A temple to Oscar Wilde? New Methodist shrine in New York City claims him as a saint
Everyone has almost certainly heard of Oscar Wilde, the witty Victorian-era Irish playwright whose many affairs with other men landed him in a British jail and eventual self-exile in France, where he died in 1900 at the age of 46.
He’s been a hero to some to the point where there’s actually a United Methodist worship space dedicated to him in the symbolic heart of New York City gay culture. Tara Burton, Vox.com’s new religion writer describes it for us.
The key, as you read this feature, is to look for any sign of dissenting voices questioning its big themes. Look for conservative Methodists defending their church's teachings on sexuality, experts on Wilde's final repentance and conversion to Catholicism. That kind of thing.
Hidden in the basement of New York’s Church of the Village, a Methodist church in Greenwich Village, is an entirely unconventional worship space.
The aesthetic -- a neo-Gothic stained glass window, a devotional statue, a series of paintings depicting the life and suffering of a martyr -- is perfectly familiar. The chapel’s advertised uses -- weddings, memorial services, contemplation -- are likewise commonplace. The subject, however, is not.
At the Oscar Wilde Temple, a religiously themed installation project by McDermott & McGough, the art-world tag of artists David McDermott and Peter McGough, the central statue and the figure of worship is of Wilde himself: the 19th-century Anglo-Irish novelist and playwright whose name has become synonymous with LGBTQ liberation.

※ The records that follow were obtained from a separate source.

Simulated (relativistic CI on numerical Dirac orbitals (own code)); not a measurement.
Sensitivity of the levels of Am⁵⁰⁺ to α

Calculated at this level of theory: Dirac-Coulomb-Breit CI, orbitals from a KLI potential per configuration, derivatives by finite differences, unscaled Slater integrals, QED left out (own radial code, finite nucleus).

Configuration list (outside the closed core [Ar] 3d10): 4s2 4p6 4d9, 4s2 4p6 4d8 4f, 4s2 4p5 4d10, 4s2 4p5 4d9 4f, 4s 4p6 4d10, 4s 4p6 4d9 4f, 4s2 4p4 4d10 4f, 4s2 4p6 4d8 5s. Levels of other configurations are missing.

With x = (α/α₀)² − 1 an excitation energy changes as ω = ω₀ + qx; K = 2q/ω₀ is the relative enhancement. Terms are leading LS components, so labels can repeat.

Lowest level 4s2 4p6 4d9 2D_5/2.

A series of paintings modeled after the traditional Christian stations of the cross -- representing different moments in Jesus’s trial and crucifixion -- tell the story of Wilde’s 1895 trial for “gross indecency” (i.e., homosexuality) and subsequent two-year imprisonment. In each panel, all of which are modeled after then-contemporary newspaper engravings of the trial, Wilde sports the gilded halo of Christian iconography.
Wilde actually was born and baptized an Anglican, then re-baptized as a Catholic thanks to his mother’s friendship with a Catholic priest. He fell away from religion for some time but planned to convert back to Catholicism, only to get cold feet and back out on the very day of the ceremony.
Back to the “temple:”
Equal parts art project and ritualistic space, the temple, which will be open through December 2, is available to rent for gatherings both sacred (the aforementioned wedding, poetry readings, a planned discussion of queer theology) and profane (the temple’s curator, Alison Gingeras, jokingly suggested a séance to honor Wilde’s death day, November 30).
But is the Oscar Wilde Temple actually, well, a temple? The participatory nature of the duo’s art exhibit, as well as its Christian imagery and its relationship with the Church of the Village, reflects the porous boundaries between art, ritual, and religion.
The piece brings up some good questions, as a temple betokens worship and I don’t think any of the visitors to this place are out to bow the knee to Wilde.
In defining itself as a ritualistic space, the temple serves as a powerful reclamation of religious ritual by those who have not historically had access to it, something with which Wilde -- a deathbed convert to Catholicism -- would doubtless have been familiar. Even earlier, in his De Profundis, an 1897 letter written from then-inmate Wilde to his former lover Lord Alfred Douglas, Wilde writes movingly of his desire “to found an order for those who cannot believe: the Confraternity of the Faithless, one might call it, where on an altar, on which no taper burned, a priest, in whose heart peace had no dwelling, might celebrate with unblessed bread and a chalice empty of wine.” He adds: “Every thing to be true must become a religion. And agnosticism should have its ritual no less than faith.”
The piece continues with an interview with the Methodist minister of the host church, who approved the installation of the exhibit, which is filled with Catholic iconography that gets linked to gay narratives.
“There's a reason that Catholic iconography keeps popping up in LGBT art: It's become powerful through centuries of use, and it partakes, even if obliquely, of the rich Catholic theology of suffering,” Dan Walden, a graduate student at the University of Michigan and a gay Catholic, told Vox. “I think people from more liturgical backgrounds do miss and need ritual.” He added that despite the growing presence of progressive or pro-LGBTQ Catholic parishes, such a thing should not be taken as a given.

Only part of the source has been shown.